Adiabatic

adiabatic (Rankine)
Scottish engineer William Rankine's 1859 explanation of how curve AC is an adiabatic curve, representing an expansion of a substance made without receiving or emitting heat. [3]
In thermodynamics, adiabatic, from a-, meaning “not”, + -dia-, meaning “through”, + -bainein, meaning “to go” (Waser, 1966), refers to a system undergoing a process in which NO heat is allowed to go through the boundary (e.g. using heat-insulating material); only work is exchanged with the surroundings. [1] The basic model of the term is that in which a substance expands, pushing on the piston, in such a way that no heat transfers across its boundary, whereby all of the energy of the expanding body is transferred to the piston as work (via pressure volume work).

Etymology
The premise of a vessel changing temperature, without the addition of removal of heat, via the contact of a hot or cold body, was first noticed in respect to experiments with the vacuum pump; the following is a synopsis:

Higgins’ theory [1776] accounted for the phenomenon of the heating (or cooling) of a gas when it is suddenly compressed (or expanded): ‘adiabatic’ heating or cooling as it was later called. This had first been noticed in connection with experiments on the air pump. Cullen mentioned it but had no insight into its significance. Higgins also referred to it, and Johann Lambert pointed out that when air enters an evacuated vessel the temperature rises. His explanation was that even ‘empty’ space contains the ‘matter of heat’, so that the entry of air carrying more heat must cause a rise in temperature; and he went on to suggest that suddenly reducing the volume of a void should have a heating effect.”
Donald Cardwell (1971), From Watt to Clausius (pg. 58)
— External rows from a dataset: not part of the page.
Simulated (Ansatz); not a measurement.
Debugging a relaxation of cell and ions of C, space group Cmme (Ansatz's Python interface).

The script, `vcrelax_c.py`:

In 1859, William Rankine, in his A Manual of the Steam Engine and Other Prime Movers, introduced the term “adiabatic”, consisting of the double Greek prefixes: a- (not) and dia- (through or across), thus referring to boundaries in which no heat can pass, referring to a special class of pressure-curves corresponding to the case of expansion within an envelope impermeable to heat. [2]

Physical description
In 1936, Italian-born American physicist Enrico Fermi stated that an adiabatic transformation is one that is thermally-insulated and reversible. The "reversible" addendum, however, may not be the the way in which the original sense of the term is used. In any event, Fermi says that in a piston and cylinder, the adiabatic process is done such that the cylinder is made of non-heat-conducting walls and the piston is shifted inward or outward very slowly. [4] The condition of "thermally-insulation" implies that:

 dQ = 0 \,

Substitution into the first law equation for this process:

 dU = dQ - dW \,

gives:

 dU = - dW \,

which means that "adiabatic expansion" correlates to an internal energy decrease; whereas, conversely, "adiabatic contraction" correlates to an internal energy increase.

Quotes
The following are related quotes:

“Suppose a piston moves inward, so that the atoms are slowly compressed into a smaller space. What happens when an atom hits the moving piston? Evidently it picks up speed from the collision. You can try it by bouncing a ping-pong ball from a forward-moving paddle, for example, and you will find that it comes off with more speed than that with which it struck (Special example: V an atom happens to be standing still and the piston his it, it will certainly move.) So the atoms are ‘hotter’ when they come away from the piston than they were before they struck it. Therefore, all the atoms which are in the vessel will have picked up speed. This means that when we compress a gas slowly, the temperature of the gas increases. So, under slow compression, a gas will increase in temperature, and under slow expansion it will decrease in temperature.”
Richard Feynman (1963), Lectures on Physics, Volume One (pgs. 1-4); supposedly an explanation of adiabatic compression on a fundamental level [5]

References
1. Perrot, Pierre. (1998). A to Z of Thermodynamics (adiabatic, pgs. 6-7). Oxford: Oxford University Press.
2. (a) Clausius, Rudolf. (1879). The Mechanical Theory of Heat (pg. 68). London: Macmillan & Co.
(b) Truesdell, Clifford. (1980). The Tragicomical History of Thermodynamics, 1822-1854 (pg. 33). Springer-Verlag.
3. Rankine, William. (1859). Manual of the Steam Engine and Other Prime Movers (adiabatic, pgs. 302, etc.) London: Charles Griffin and Co.
4. Fermi, Enrico. (1936). Thermodynamics (pg. 25). Prentice Hall.
5. Hanlon, Robert. (2020). Block by Block: the Historical and Theoretical Foundations of Thermodynamics (Illustrators: Robert Hanlon and Carly Sanker) (adiabatic, pg. xiii). Oxford University Press.

External links
‚óŹ Adiabatic – Wikipedia.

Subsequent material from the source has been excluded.